Celery: stuck in infinitly repeating timeouts (Tim

2020-07-20 07:19发布

问题:

I defined some tasks with a time limit of 1200:

@celery.task(time_limit=1200)
def create_ne_list(text):
    c = Client()
    return c.create_ne_list(text)

I'm also using the worker_process_init signal to do some initialization, each time a new process starts:

@worker_process_init.connect
def init(sender=None, conf=None, **kwargs):
    init_system(celery.conf)
    init_pdf(celery.conf)

This initialization function takes several seconds to execute.

Besides that, I'm using the following configuration:

CELERY_RESULT_SERIALIZER = 'json'
CELERY_TASK_SERIALIZER = 'json'
CELERY_ACCEPT_CONTENT = ['json']
BROKER_URL = 'amqp://'
CELERY_RESULT_BACKEND = 'amqp://'
CELERY_TIMEZONE = 'Europe/Berlin'
CELERY_ENABLE_UTC = True

and start my worker with the following command:

celery -A isc worker -l info --concurrency=3

As expected, starting the worker results in the initialization function being called three times. Now, I can send tasks and they are being executed and everything seems to run smoothly.

BUT: As soon as a tasks exceeds its time limit, the worker gets caught in an infinite loop of spawning and being killed off again because of exceeding the time limit.

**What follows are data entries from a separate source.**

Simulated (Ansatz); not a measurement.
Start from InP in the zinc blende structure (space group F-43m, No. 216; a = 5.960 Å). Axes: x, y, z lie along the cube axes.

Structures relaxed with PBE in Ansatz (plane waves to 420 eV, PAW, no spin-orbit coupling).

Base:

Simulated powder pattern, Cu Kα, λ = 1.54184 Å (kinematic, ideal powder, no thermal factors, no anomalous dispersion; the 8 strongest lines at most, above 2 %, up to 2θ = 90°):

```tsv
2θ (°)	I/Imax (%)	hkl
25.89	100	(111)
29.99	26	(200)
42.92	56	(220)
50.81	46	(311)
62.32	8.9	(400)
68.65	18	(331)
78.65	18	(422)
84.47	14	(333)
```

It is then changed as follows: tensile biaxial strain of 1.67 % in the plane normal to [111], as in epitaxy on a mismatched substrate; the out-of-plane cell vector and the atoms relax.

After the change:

[2014-06-13 09:46:18,978: ERROR/MainProcess] Timed out waiting for UP message from <Worker(Worker-20381, started daemon)>
[2014-06-13 09:46:20,000: ERROR/MainProcess] Process 'Worker-20381' pid:18953 exited with 'signal 9 (SIGKILL)'
// new worker 20382 getting started, initialization getting triggerd and soon after that -->
[2014-06-13 09:46:18,978: ERROR/MainProcess] Timed out waiting for UP message from <Worker(Worker-20382, started daemon)>
[2014-06-13 09:46:20,000: ERROR/MainProcess] Process 'Worker-20382' pid:18954 exited with 'signal 9 (SIGKILL)'
// and so on....

Does anyone has an idea why this is happening?

回答1:

The answer seems to be that the signal worker_process_init requires the handler to not be blocking for more than 4 seconds.

http://celery.readthedocs.org/en/latest/userguide/signals.html#worker-process-init

Because my init function takes longer to execute, the worker will be terminated automatically. After that it naturally restarts and triggers the init function again, which then results in the worker being terminated again and so on.